Tal Einat added the comment:
Indeed, I seem to have been misinterpreting the grammar, despite taking care
and reading it several times. This strengthens my opinion that we should use
str.isidentifier() rather than attempt to correctly re-implement just the parts
that we need.
Attached is a patch which fixes HyperParser._eat_identifier(), to the extent of
my testing (tests included).
When non-ASCII characters are encountered, this patch uses Terry's suggestion
of checking for valid identifier characters using ('a' +
string_part).isidentifier(). It also employs his suggestion of how to avoid
executing this check at every index, by skipping 4 characters at a time.

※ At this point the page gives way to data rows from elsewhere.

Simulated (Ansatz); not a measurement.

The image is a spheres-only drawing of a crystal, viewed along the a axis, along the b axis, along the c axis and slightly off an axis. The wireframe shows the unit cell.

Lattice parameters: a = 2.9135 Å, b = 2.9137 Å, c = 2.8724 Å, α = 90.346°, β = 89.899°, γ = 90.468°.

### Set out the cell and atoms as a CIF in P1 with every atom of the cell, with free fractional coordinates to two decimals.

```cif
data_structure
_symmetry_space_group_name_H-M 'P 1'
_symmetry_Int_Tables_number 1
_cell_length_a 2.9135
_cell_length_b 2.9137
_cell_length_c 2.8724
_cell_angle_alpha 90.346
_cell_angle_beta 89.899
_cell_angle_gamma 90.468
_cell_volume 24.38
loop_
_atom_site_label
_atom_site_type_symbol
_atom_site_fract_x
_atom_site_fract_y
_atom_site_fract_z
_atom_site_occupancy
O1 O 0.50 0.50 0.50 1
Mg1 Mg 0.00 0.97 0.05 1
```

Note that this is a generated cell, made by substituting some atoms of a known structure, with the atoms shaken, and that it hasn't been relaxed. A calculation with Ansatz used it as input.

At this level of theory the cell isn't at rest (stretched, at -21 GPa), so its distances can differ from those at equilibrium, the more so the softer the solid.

However, even with this fix, HyperParser.get_expression() still fails with
non-ASCII Unicode strings. This is because it uses PyParse, which doesn't
support Unicode! For example, it apparently replaces all non-ASCII characters
with 'x'. I've added (in this patch) a few tests for this, which currently fail.
FWIW, PyParse includes a comment to this effect[1]:
<quote>
The parse functions have no idea what to do with Unicode, so
replace all Unicode characters with "x". This is "safe"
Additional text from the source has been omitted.